The process for obtaining a provisional assessment involves a structured, step-by-step approach:
Gather Information: Collect all pertinent data, invoices, contracts, and supporting documents related to the transaction. Assemble evidence explaining why the value or rate cannot be definitively determined at present.
Verify Accuracy: Scrutinize the collected information for correctness, consistency, and completeness, identifying any gaps or discrepancies that impede a conclusive assessment.
Classify Items: Categorize all components of the supply (e.g., goods, services, mixed supplies) and any ancillary charges, taxes, or exemptions that might influence the value or rate.
Calculate Totals: Compute interim totals for the identified categories, specifically noting elements that remain uncertain or contingent.
Apply Tax Rules: Consider all applicable tax provisions, including schedules, classification rules, and exemptions, which may influence the provisional calculation.
Provisional Tax Calculation: Determine an estimated tax liability based on available information, applying reasonable assumptions where necessary, and meticulously documenting the basis of this estimation.

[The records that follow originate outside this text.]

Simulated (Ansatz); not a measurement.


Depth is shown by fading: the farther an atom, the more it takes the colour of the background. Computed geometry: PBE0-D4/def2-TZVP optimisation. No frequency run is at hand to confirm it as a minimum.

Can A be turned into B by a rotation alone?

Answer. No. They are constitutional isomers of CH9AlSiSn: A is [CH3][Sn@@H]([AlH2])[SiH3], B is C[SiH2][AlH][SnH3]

Documentation: Prepare and compile all documentation supporting the provisional assessment, including calculations, assumptions, and references to governing laws or rules.
Review and Approval: Subject the provisional assessment to internal review and obtain necessary approvals from the appropriate authority or officer.
Payment or Adjustment: Make a provisional tax payment based on the estimated liability, or adjust against past payments as permissible, ensuring proper credit allocation.
Record Keeping: Maintain thorough records of the entire provisional assessment process, encompassing data used, assumptions made, calculations performed, and all communications with tax authorities.